Yes, it was a difficult track to bat on – extremely difficult. The boundaries were hard to come by, Harbhajan was turning the ball square, and the track assisted in keeping the ball slow and low.

Having said that, it was disappointing to see the lack of in-game assessment from the players in the top order. If Harbhajan was the chief tormentor from one end, we should not forget it was Deepak Chahar who was bowling from the other – someone the RCB top order should’ve done better against. To emphasise the poor nature of the approach, Virat and Parthiv played out 9 dot balls in Chahar’s first two overs – totally unacceptable against a seamer on a track where scoring was not going to be free-flowing against the spinners. The dismissal of Virat Kohli itself, was less due to a batting error or a piece of bowling genius, and more owing to the pressure created by lack of strike rotation. This is a track where the senior/international players in the team should have lead by example, and perhaps realised that this was not a 160+ track, and hence should have adapted their game-plan accordingly.

Did we get the batting order right?

The importance of a no.6 in a T20 team is often under-appreciated. In our pre-tournament previews, we discussed extensively about this. In short, having a no.6 who can anchor the innings, allows the players above him to play with a degree of freedom. In case of a collapse, like was the case today, there will be an experienced hand who can reassess the balance of the game, and take the best route forward. The game today showed exactly why. All the big guns and the experienced hands were played, and RCB had Shivam Dube on his debut, and Colin De Grandhomme who is a finisher playing in an unfamiliar scenario. Imagine a situation where Parthiv with a Moeen Ali batting at no.6, had anchored the innings at a run-a-ball till the 15th over. This could have possibly allowed the finishers in the lineup to put the CSK bowlers under pressure in the last five overs. Certainly, a score of around 125 – 130 would have given the bowlers a fighting chance on a diabolical playing surface. A small change could have possibly made a big difference.

Lack of team chemistry 

One thing that CSK have done well over the years has been keeping their core together. It means that every player understands their role like the back of their hands. With RCB, the batting order was reshuffled from previous season, and there were two new players in the top 6. When that happens, the pressure is greater on the players to possibly adjust their mindset to know what is expected off each of them. Do they score quickly? Can they afford to take time? If the scoring rate is low by the end of the powerplay, can they trust their middle order to take the team to an above-par score? All these are questions that would have been running through the minds of the top three, while facing a daunting task of playing a CSK team in conditions of utmost familiarity to them. The runout of Shimron Hetmyer was a prime example of the necessity of developing team chemistry. The run out would not have happened, if the nerves were calmer, and that could only happen in an atmosphere that is familiar to you.

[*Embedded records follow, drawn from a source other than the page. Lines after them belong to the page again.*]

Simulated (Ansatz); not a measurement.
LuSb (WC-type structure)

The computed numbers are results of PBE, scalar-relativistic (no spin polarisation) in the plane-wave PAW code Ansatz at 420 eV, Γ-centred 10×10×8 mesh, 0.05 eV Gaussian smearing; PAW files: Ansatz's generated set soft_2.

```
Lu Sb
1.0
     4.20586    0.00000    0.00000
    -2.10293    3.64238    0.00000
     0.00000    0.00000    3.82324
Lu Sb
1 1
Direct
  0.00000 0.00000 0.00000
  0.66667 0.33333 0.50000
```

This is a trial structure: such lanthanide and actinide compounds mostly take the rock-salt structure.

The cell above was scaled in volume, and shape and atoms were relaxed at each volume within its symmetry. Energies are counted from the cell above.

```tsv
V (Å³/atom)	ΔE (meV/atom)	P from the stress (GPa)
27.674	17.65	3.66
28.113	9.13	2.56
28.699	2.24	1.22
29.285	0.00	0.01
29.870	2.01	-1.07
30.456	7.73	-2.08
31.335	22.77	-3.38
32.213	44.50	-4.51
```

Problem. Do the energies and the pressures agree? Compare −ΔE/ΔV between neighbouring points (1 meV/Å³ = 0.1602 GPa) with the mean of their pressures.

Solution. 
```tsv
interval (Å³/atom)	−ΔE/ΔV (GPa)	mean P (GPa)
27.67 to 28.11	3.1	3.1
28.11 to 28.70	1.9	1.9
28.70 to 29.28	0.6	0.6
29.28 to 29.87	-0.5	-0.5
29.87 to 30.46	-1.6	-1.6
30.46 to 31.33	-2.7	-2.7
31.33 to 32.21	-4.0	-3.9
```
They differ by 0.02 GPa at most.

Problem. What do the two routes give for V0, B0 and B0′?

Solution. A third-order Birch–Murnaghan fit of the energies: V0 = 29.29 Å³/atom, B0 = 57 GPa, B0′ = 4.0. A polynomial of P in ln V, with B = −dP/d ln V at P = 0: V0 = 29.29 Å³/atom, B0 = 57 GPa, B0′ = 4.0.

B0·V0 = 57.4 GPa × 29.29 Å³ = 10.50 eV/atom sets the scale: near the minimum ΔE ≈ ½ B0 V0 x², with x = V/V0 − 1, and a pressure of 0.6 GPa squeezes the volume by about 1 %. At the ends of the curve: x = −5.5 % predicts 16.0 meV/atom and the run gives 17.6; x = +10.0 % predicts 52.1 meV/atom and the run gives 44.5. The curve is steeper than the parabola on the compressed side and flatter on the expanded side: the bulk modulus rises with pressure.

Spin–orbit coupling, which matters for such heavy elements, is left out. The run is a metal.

A rare positive – the powerplay bowling

On a night where there was hardly anything to cheer about, there was one obvious positive. Yes, the track assisted spinners, but one must have the quality to take advantage of it. We seldom see Chahal being used in the powerplay, and in this game perhaps it was out of desperation for wickets that we got to watch him bowl three overs inside the first six. What was impressive was that Chahal showed that he possesses the mindset required to bowl with fielding restrictions. Chahal is used to bowling with five fielders outside the 30-yard circle, and uses his variations, and the pressure created by virtue of the game situation, to lure the batsman into false shots. In this game, he had to perform a different function, and seeing him do that with competence augurs well for future games where the team might encounter similar conditions. 

The first sights of Navdeep Saini, the 26-year old quick from Delhi, steaming in and clocking 140 KPH with consistency was one to behold. Saini hitting Watson on the helmet, brought back memories of the famous Watson V Wahab battle in the 2015 world cup quarter-final at Sydney. Saini despite his raw approach, looks a serious prospect, and could prove to be an asset in a bowing unit which looked short on wicket-taking bowlers apart from Umesh Yadav before the start of the season. Even more so, on a Bangalore pitch which will provide him with more assistance than the Chennai turner.

The team combination

Ask any expert, and they will tell you that finding your team’s best combination early in the tournament is the key to a team’s top-4 hopes. Apart from a tweak or two, the lineup had everything. Class at the top, reliable batting options apart from Virat and AB De Villiers, big-hitters down the order, and seven bowling options. Perhaps, one could make a case for the inclusion of a Tim Southee, and a slight reshuffle in the batting order, but the rest of the team looks bang on. Unlike the previous two years where it took almost half a season to find the right combination, this team already seems to have their best playing eleven figured out.

In conclusion…

It might have been a performance reminiscent of the previous season, but there is a lot to look forward to. Perhaps it was the nerves, perhaps the overzealousness which was apparent in the batting, or just a bit of greenness early in the tournament. The game was pretty much over in the first ten overs, when the team lost 5 wickets, a feat which we hope will never be repeated again. Facing a CSK team in their own den was always going to be an uphill task, made impossible by the playing conditions. Despite a seemingly crushing defeat, the team should not be tinkered with except for a change or two, if the players are to develop an understanding playing together. Remember, it is a marathon, not a sprint, and the way the team reacts to this defeat over the next few weeks will tell us a whether lessons have been learnt from previous two seasons or not. A disappointing result, but not all is lost.